Industry sources said yesterday that WIN had an offer of $13.85 on the table before PBL Media came along with its deal, which effectively values Sunraysia at under $12 a share. Investec chairman David Gonski advised Sunraysia on the deal. Now WIN is taking Sunraysia to court.
On the face of it this represents a split between the two long time associates. WIN is Nine’s biggest and most important affiliate; it dominates regional TV broadcasting along with Nine’s other affiliate, NBN.
WIN’s argument isn’t with PBL or the Packer camp; it’s with Sunraysia and its CEO and biggest shareholder, Eva Presser.
But WIN is arguing with PBL Media over a new affiliation agreement with Nine. Southern Cross Broadcasting has already struck an agreement with PBL for its Adelaide Nine network affiliate. That is thought to be a share of Adelaide’s revenues of around 30%.
Nine however wants a higher deal with WIN: 50% of revenue or up to 20% or so of Nine’s costs. That would put the payment around $160 million based on Nine’s costs of around $800 million in a full year.
WIN doesn’t want to pay that much and has refused to talk any further. WIN currently pays around 30% of its revenues to Nine in affiliation payments.
Sunraysia has also been in dispute with Nine and PBL on a new agreement and had not negotiated for some months before the $136 million offer was made by PBL Media.
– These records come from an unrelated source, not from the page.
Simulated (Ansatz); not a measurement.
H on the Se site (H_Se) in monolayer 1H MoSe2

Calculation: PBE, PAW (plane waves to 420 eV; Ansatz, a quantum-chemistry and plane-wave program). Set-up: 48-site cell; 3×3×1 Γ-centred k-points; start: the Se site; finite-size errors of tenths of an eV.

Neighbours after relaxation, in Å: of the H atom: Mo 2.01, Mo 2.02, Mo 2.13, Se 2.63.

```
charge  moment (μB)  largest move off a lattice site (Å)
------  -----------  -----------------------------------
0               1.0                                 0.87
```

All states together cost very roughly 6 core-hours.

Neither WIN nor Packer wants the WIN affiliation agreement to fall over. WIN would have nothing else to broadcast and millions of Australians would be without popular programming; PBL and Nine could not broadcast direct because that would breach the 75% maximum cap on broadcasters (that’s the maximum level of the Australian population any one broadcaster can cover) and Nine would be without upwards of $100 million in affiliation payments from WIN.
The court action against Sunraysia appears to be an attempt to pressure the PBL deal either to lessen the pressure on the new affiliation agreement, or, in the event of securing a favourable judgment, to acquire something to trade with the Packer camp.